The appalling destruction of the Juukan Gorge site in 2020 by Rio Tinto was all the more shocking because it was entirely legal and it was not an isolated event. First Nations cultural heritage is being destroyed, damaged, degraded and displaced every day across this country. Rio Tinto was widely condemned after it was legally allowed to blow up the 46,000-year-old caves in May 2020 under WA's outdated Aboriginal Heritage Act. The Puutu Kunti Kurrama and Pinikura peoples were left devastated, while Rio Tinto tried to save face by overhauling its executive team and admitting it had breached traditional owners' trust.

The inquiry into the destruction of Juukan Gorge recommended stronger overarching heritage legislation, co-designed with Indigenous people, that provides minimum standards for all states and territories. Australian legislation to protect First Nations cultural heritage is failing; it is just not working to support the rights of First Nations people. Many sacred First Nations sites across the country are currently under real and serious threat, like the sacred rock art at Murujuga and in Darwin, sacred forests in the Pilliga, caves along the Great Australian Bight and burial grounds and songlines in the Tiwi Islands. Rather than keeping First Nations cultural heritage safe, our laws are enabling its destruction. Current cultural heritage protection arrangements are creating real uncertainty for First Nations people and for proponents. Cultural heritage is considered way too late in assessment and approval processes, often even after those processes have been basically completed.

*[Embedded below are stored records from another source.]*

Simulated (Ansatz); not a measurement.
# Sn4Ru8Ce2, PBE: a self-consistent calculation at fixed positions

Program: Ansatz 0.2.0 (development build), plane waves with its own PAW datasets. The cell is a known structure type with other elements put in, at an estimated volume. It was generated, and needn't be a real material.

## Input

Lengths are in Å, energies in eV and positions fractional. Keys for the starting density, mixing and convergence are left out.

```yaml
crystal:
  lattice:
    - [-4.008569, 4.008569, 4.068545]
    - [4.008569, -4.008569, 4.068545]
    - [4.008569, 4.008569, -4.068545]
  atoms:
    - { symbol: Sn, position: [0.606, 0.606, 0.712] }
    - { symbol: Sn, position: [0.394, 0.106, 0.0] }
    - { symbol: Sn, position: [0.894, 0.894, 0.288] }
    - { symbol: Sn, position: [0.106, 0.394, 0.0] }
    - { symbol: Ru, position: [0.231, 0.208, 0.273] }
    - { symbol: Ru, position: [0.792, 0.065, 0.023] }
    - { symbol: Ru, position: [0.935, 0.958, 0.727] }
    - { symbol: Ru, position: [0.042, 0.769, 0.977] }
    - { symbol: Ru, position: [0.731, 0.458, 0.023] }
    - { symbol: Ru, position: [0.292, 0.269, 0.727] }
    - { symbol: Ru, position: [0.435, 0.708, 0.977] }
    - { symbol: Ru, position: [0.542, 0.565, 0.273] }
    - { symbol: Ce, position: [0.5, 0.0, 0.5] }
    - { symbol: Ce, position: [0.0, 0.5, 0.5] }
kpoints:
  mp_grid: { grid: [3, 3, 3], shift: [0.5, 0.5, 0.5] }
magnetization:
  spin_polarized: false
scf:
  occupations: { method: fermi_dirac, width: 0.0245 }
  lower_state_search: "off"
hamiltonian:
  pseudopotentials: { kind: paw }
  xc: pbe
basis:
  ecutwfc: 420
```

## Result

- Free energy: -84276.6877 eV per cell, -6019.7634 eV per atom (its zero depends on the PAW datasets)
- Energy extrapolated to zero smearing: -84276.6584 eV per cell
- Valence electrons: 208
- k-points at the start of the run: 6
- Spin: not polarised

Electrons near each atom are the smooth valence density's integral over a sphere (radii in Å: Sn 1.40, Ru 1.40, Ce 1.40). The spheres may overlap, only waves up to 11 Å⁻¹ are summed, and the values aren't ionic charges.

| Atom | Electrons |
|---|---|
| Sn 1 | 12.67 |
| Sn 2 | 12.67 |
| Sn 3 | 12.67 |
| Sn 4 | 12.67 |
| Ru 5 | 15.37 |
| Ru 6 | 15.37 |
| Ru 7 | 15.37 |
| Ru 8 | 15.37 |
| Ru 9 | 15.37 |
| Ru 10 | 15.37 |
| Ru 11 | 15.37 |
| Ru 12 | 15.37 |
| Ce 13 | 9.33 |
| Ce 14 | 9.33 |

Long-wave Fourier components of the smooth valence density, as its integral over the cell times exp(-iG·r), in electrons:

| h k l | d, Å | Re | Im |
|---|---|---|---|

Labor committed to strengthening cultural heritage protection laws nationally. Tragically, rather than doing that, they have so far been complicit in the destruction of cultural heritage, by prioritising the profits of the gas cartels and their climate-wrecking projects. This comes at a great cost to traditional owners and is an affront to First Nations people around the country. We are talking here about the destruction of some of the world's oldest rock art, created by members of the world's oldest continuous culture—and our laws allow it! It is legal!

Labor must deliver long-overdue cultural heritage reforms that support and empower traditional owners and communities to preserve their connection to their ancestors and to protect their rich, historic and vibrant culture from inappropriate developments. We must ensure First Nations communities have autonomy and control over decisions concerning their own heritage by guaranteeing free, prior and informed consent as a fundamental element of all EPBC decisions. The fight for better protection of cultural heritage is one that all Australians can get behind. First Nations cultural heritage is Australian cultural heritage. We need real reforms to the EPBC Act that protect First Nations cultural heritage, our forests, our seas and our animals for future generations.

But we have a deforestation crisis on our hands! Congratulations to us! Here in Australia, we are responsible for more deforestation than almost any other country on earth. And the Labor government wants to make it worse.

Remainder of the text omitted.